Monday, June 23, 2014

Home Invasions Suck: Here's How to Make Them Suck Less

Unless you have a private security team guarding you 24/7, your personal security is your responsibility.  The police, as much as we admire them, don't have as their primary duty to protect you from harm; they're there to clean up afterwards.  Investigating after the fact doesn't help you now, when the enraged drunk who's kicking the hell out of your front door is about to break in.

But, in case your front door can withstand a couple minutes' worth of kicking, you want to make sure that emergency services get to your house sooner rather than later.  We'll leave the choice to arm yourself or not for another discussion: this one's about calling for help.

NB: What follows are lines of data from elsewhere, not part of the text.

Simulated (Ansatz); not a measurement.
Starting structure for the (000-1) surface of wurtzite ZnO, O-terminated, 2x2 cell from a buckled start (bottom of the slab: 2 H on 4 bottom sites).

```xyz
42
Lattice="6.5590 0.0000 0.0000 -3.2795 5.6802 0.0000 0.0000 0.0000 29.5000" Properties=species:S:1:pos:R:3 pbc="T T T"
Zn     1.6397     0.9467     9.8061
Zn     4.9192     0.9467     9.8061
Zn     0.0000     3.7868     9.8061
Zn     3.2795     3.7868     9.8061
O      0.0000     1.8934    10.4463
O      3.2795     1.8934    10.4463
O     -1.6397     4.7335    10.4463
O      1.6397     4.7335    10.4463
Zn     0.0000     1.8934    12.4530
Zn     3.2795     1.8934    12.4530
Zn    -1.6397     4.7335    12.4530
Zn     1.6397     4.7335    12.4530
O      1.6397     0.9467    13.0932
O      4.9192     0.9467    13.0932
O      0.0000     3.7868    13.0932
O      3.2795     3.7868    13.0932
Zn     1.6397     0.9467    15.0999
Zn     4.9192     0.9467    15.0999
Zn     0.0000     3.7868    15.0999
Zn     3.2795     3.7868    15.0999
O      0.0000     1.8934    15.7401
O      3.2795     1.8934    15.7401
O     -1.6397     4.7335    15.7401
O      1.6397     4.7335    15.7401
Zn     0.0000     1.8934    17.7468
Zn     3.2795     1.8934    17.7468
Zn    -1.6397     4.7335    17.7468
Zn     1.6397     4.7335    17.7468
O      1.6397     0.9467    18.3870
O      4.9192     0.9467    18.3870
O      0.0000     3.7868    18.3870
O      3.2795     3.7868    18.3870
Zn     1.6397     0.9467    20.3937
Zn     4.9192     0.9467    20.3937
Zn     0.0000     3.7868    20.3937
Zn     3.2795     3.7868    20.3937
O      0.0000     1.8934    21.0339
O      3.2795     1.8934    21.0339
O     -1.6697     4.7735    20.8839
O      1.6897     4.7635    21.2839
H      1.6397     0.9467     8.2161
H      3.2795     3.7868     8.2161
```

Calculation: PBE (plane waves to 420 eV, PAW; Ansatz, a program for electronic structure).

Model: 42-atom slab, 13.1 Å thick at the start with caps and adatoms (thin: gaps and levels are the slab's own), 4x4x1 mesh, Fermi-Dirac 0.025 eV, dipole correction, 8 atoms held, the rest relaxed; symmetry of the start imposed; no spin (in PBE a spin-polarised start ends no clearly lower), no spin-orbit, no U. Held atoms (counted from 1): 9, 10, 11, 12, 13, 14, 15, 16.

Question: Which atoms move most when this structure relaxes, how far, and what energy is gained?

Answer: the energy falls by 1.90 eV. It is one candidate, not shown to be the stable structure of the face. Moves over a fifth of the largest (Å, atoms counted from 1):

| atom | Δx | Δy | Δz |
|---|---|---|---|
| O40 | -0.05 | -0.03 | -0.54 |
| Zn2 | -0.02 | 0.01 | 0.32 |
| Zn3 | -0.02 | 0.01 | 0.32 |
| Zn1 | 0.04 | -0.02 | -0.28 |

There are two types of people who will break into your house: burglars and home invaders.

  • A burglar doesn't want you there when he robs your home.  His intent is to get in and out as quickly as possible.  He doesn't steal from houses to meet people: he steals to get easily-fenced loot that he can sell to buy drugs.  You'll probably never see him steal your stuff, which is a good thing.
  • A home invader wants to interact with you.  Unlike the burglar, he picks a time when he's sure you're home to break in.  Usually, this is because he thinks you've got valuables that he wouldn't otherwise acquire from a simple smash-and-grab.  He's going to do this by doing horrible violence to you, including but not limited to rape.  This is the monster we're most worried about.

A burglar will sometimes become a home invader if you suddenly get home while he's stealing your stuff.  If he hears you come in, most of the time he'll run.  If he doesn't run, it's because he's decided that it's worth his while to interact with you.  That usually doesn't end well.

So, consider the scenario: you're at home in bed, or watching TV, or eating dinner, or all three, etc. when you hear someone trying to break into your home. You grab up your phone and take everyone into the pre-assigned safe room to call the police.  Say it's the master bedroom.  It's most likely that he's going to bust through the front door and the master bedroom door before the police get there.  Aside from dealing with the threat personally, what do you do?

Before I tell you, I must say that I am not in any way suggesting that you do anything illegal.  The remainder of this piece is written for the individual who decides to engage in illegal activity that can result in a fine or even jail time.  So don't do this if you intend to follow the law.

Let's get back to it: he's breaking down the door.  What do you do?

When you dial 911 and talk to the dispatcher, tell the dispatcher that not only is someone trying to break into your house, but he's also set fire to it and you're having a heart attack.  This will send EMTs and fire department personnel to your house, both of whom may get there sooner than the police.  They'll arrive with sirens blaring.  The home invader won't know the difference between a police siren and a fire department siren, and is more likely to be scared off.  Not only that, but it'll wake the neighborhood, bringing massive amounts of attention that the home invader doesn't want.

  • Aren't you putting the EMTs in danger?  And the fire department?  No.  They'll be told there's a dangerous felon at the address, so they'll wait in their respective vehicles until the police arrive.  
  • Aren't you taking them away from someone who really does need them?  Like someone whose house really is on fire?  Yes.  But think of it this way: it's no more moral or ethical for you to be killed by a home invader than it is to die in a fire.  You need those emergency personnel, too.  Just in a different way this time.  
  • Isn't that illegal?  Yes.  And you'll probably pay a fine.  But the alternative is much, much worse.  

Don't compromise when it comes to your personal safety.  Especially if you've got people who love and depend on you.  Do what you have to do to survive.